I’ve got a recommendation, which is check out the Lizzy Ross Band and climb on the bandwagon before she takes off. This way when she’s super-famous and popular as all get-out, you can be one of those people who say, obnoxiously, “Oh, the first few albums were great but now that she’s all famous she’s totally sold out.”
However, in order to get to the point where people erroneously and vindictavely accuse her of selling out, you should first check out the North Carolina singer’s new album “Read Me Out Loud.” Folksy, jazzy, bluesy in all the best senses of those words, it’s like country music the way you wish country music would be rather than the redoubt of pop triflngs it is. Ross carries the songs along, from the mournful cemetery ballad of “Black River” that opens the album to the joyful “Cross the Cuyahoga,” with a voice like cigarettes and the smoothest whiskey you’ve ever tasted.
Full disclosure: I met Lizzy Ross, winner of the 2011 Carolina Music Award for Rock Female and the 2011 Best Female Blues artist at the Charlotte Music Awards, because she dates one of my best friends from college–coincidentally also named Ross.

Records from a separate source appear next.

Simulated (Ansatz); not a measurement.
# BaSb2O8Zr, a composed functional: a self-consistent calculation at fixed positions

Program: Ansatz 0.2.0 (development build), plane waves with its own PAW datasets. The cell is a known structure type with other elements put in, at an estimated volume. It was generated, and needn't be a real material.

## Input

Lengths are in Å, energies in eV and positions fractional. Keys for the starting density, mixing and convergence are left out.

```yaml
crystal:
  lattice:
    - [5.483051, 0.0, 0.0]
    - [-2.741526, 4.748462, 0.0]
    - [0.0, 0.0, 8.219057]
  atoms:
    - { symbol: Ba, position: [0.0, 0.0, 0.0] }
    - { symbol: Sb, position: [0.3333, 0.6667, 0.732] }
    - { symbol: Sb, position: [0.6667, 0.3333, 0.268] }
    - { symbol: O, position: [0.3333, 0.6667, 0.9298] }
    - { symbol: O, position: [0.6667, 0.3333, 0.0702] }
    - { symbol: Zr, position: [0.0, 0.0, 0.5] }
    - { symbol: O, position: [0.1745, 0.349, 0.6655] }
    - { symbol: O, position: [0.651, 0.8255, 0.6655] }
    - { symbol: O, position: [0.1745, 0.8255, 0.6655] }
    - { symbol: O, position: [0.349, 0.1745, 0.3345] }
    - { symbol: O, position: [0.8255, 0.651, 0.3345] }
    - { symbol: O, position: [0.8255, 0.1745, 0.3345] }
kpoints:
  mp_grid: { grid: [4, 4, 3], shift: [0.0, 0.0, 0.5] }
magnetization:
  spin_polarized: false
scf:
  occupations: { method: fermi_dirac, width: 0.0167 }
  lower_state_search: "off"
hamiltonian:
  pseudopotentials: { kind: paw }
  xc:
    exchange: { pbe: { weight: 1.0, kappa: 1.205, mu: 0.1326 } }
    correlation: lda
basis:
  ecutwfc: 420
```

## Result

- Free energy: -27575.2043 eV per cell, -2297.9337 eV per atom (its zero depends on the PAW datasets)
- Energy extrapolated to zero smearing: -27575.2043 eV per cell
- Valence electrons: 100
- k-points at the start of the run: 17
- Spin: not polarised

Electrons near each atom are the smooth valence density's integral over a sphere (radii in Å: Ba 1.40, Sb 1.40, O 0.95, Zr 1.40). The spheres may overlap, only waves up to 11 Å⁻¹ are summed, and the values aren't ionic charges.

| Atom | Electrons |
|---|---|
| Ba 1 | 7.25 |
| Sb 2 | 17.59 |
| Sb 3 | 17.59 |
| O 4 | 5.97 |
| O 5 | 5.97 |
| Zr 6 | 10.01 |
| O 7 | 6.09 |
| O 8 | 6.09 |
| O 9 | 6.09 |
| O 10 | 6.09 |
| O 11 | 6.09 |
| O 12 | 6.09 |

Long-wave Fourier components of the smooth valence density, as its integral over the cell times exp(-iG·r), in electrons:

When Ross told me she was a singer, I thought he meant in the way that any chachbag with a guitar playing for the Tuesday crowd at McGees is a singer. Like what I would probably be if I’d ever managed to master that F chord on the guitar. But no, I listened to some of her stuff via her website, and I was like, “Holy shit. Ross way overshot on the woman I thought he was capable of convincing to put up with his drunken shenanigans.”
I’d heard some of the songs on “Read Me Out Loud” before he sent me a copy of the CD, but it’s been on regular rotation on my iPod since it arrived. With terrific songwriting, interesting arrangments, and Ross’s (Lizzy, not “Ross” Ross) microphone-rattling voice, it does what great blues/folk music should do, which is to make you feel like you’re home even if it’s not the home that would spring to mind when you say that word.
For some reason it makes me think of me, Ross (my college buddy, not Lizzy) and our four other roommates sophomore year when we used to get drunk and heave cinderblocks over our heads in a game we called “We’re Awesome” (true story). It reminds me of North Carolina and northeastern Ohio. It reminds me of friends I’ve had and friends I probably don’t even know yet.
Someone (Lincoln Hall, the Vic) please book her, so Chicago can see her live, and Ross and I can play a rubber-match game of We’re Awesome.